I think I told you we were inspected by the Corps Commander last Saturday & to-morrow I have got to go back as we are to be inspected by a still greater personage. I have had a maze of instructions issued to-day as to what is to happen but I don’t understand a word at present, but I suppose it will come all right on the day. I have only got a representative crowd of 20 per Battalion from this Brigade to look after.
Very many thanks to father for going down to the C. O.’s memorial service. I saw from the Surrey Advertiser this week that he was there.
The socks will be very welcome if you send them along. If you have things & don’t know what to do with them Mrs. Elias Morgan at the Depot Guildford would take them. she runs a thing called the Queens Comforts Fund for all the Battalions of the Queens & I have got several things from her & am expecting more.
Many thanks for the tongues & cake & pickles from the J. A. & N. C. S. L. I had an excellent meal last night at 2:30 a. m. after we had taken over. It is always a busy time getting settled in & one gets little sleep the first night & the tongues filled an aching void.
I have now got Peter as my adjutant having very tactfully got rid of Woollatt & turned him on to command a company in Peter’s place. I think the change will be a great blessing, especially to me as it relieves me of a lot of work.
There was a little excitement last night a few trenches away on our right. I think someone put up a mine or two, anyhow there was a terrific rumpus everybody, guns & everything going for all they were worth for quite a long time. Our own trenches were absolutely quiet but down here we got the full benefit, as all the bullets which miss the trenches whistle over our dugout. Of course in the dug out & when under the shelter of the canal bank we are absolutely all right, but our transport was just coming up at the time & I was afraid that they would catch it all. However they came through unscathed & now all is peaceful again.
I said 6 footballs before counting them, but it was 4 & they will come in very useful later on. We are starting an Institute at our Rest Camp & I suppose later on there will be concerts there & suchlike I don’t know if we have any talent in the Battalion, but I must find out. The Institute is a large barn & will be a very good place when finished.
I have it on my mind that some of you have asked me some questions in letters recently which I haven’t answered. I am afraid I have torn up the letters, so if you want to know anything please repeat & I will try to answer. I got the Engineering paper all right, but I should prefer the Locomotive Magazine price 2d published on the 15th of each month & shall be very much obliged if someone will send it along. Please thank Cecily for her cigarettes, which are very nice. Unfortunately I am stocked with them at the moment & have more than I can get through, as I do not smoke them much.
I must now cease
love to all
As to the pram I don’t want Jo to have it, if anyone else is using it but only when it is idle I am letting him know.

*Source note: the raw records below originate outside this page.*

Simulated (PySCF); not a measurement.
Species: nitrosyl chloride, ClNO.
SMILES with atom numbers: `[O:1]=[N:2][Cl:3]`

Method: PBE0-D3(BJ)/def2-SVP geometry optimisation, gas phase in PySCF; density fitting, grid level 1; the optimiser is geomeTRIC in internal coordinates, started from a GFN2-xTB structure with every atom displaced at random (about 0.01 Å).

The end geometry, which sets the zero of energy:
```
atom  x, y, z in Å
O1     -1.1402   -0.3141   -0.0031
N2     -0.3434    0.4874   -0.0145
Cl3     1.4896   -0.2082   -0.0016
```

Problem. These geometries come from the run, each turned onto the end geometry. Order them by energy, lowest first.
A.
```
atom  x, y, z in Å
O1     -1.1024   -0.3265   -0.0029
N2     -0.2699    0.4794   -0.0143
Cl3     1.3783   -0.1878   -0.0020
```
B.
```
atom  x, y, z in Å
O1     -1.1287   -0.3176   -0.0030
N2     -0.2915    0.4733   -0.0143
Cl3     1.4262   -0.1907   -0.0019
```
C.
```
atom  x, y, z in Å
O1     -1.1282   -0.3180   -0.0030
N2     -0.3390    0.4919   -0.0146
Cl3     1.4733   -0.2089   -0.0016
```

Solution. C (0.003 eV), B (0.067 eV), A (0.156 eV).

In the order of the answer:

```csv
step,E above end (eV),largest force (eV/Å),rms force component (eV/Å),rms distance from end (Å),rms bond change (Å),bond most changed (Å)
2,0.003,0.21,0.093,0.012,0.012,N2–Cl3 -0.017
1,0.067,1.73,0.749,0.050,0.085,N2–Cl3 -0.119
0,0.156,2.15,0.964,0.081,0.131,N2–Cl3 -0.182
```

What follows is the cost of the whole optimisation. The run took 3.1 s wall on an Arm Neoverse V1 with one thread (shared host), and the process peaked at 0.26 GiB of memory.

It is easy when reading a letter from the front to only focus on the military details present. To do so misses some of the interesting things that concerned soldiers and their families.
This is a long letter in which Peirs is addressing some specific issues of concern to his mother while also telling her what he is up to. It demonstrates the closeness between home front and trench and shows something of the emotional bond between family members as they try to figure out their new roles in war-time. At the start of the letter, Peirs acknowledges the correspondence he had received the previous week. This is a courtesy but also has a practical value so that family members could track what they did and did not write to him (and which letters have been lost, etc.). You will note that letters took about two to three days to reach him at the front from London, so he was able to keep well-informed (and well-connected) to his parents. Though the world around him is very different than that of his civilian life, home is never that far off his mind.
You will also note how active his family is in trying to support him. His father sent footballs the previous week for the men in the battalion to play with when they are out of the trenches. His father also courteously attended the memorial service for his commanding officer who was killed at Loos. His sister Cecily sent him a bumper of cigarettes, which he didn’t need being ‘well supplied’ but was thankful for anyway. Finally, his mother sent a hamper of food along as well as some comfortable socks. Peirs instructs her to send what she has but doesn’t need to the Queen’s Comfort Fund, which will distribute the items to men in the Regiment.